Harold Eugene Doc Edgerton: Pioneering Photographer and Inventor
Harold Edgerton was a renowned scientist, inventor, and photographer notable for his pioneering work in stroboscopic flash photography.
Born in Fremont, NE, in 1903, Edgerton was a scientist, inventor, photographer, and pioneer in stroboscopic flash photography while working as a professor of engineering at the Massachusetts Institute of Technology. Professor of Engineering at MIT and author of "Flash: Seeing the Unseen by Ultra High-Speed Photography," Harold Adjutant revolutionized photography by inventing ways for strobe lighting to be used as a common lighting device.

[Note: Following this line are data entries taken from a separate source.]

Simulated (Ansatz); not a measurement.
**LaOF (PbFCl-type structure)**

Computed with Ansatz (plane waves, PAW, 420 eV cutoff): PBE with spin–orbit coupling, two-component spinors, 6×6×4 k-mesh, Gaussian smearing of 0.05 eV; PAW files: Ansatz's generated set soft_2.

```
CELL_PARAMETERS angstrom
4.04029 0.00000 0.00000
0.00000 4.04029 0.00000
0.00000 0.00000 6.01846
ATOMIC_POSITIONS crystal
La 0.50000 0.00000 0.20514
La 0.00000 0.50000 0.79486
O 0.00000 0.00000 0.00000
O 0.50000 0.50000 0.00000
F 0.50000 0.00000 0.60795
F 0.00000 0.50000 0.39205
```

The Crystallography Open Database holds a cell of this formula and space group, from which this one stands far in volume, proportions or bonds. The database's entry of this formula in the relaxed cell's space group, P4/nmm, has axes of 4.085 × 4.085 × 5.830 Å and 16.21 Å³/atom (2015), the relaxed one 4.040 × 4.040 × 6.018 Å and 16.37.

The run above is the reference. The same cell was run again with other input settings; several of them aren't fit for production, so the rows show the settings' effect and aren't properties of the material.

As a scientist and inventor at MIT, Edgerton, known as Doc, worked not only with flash lighting for still photography but also pioneered stroboscopic lighting in motion picture films and photography. Edgerton's Flash Studies produced astonishing imagery of flash-stop action of people and objects in motion: a golf club swinging, a child skipping rope, an archer and arrows, an acrobat flipping, a tennis racket swinging through mid-air, a bullet through a banana, water coming from a tap, bursting balloons, and droplets in milk. Edgerton was the first photographer to utilize this flash technology in sports stop-action photography, making electronic handheld flash the common photographic tool.
With seemingly no end to the uses for powerful surges of light, Edgerton was asked to help take photographs at night from Air Force planes during the World War II invasion of France. Coupled with radar, the cameras and the strobes were timed to trigger bursts of powerful amounts of light to create images over enemy territory. It was the first time images of enemy territory on film were used for U.S. Army reconnaissance.
High-powered bursts of light being his speciality, Edgerton, known for being a clever problem solver, also worked closely with famed underwater exploration scientist Jacques Cousteau to create lighting to illuminate the sea floor for photography and documentation. Edgerton's photographs reveal a time when photography was synonymous with science, and although his photographs were taken as studies of movement, they are eloquent and fluid, his method and composition a visual sonnet—an art form in themselves. Each photograph reveals lyrical movement broken into fragments within one capture. Geometrics, science, photography, composition, and flash techniques all meld together into a surreal yet academic conceptual body of work.
Edgerton died suddenly in January 1990 in Massachusetts at the age of 86.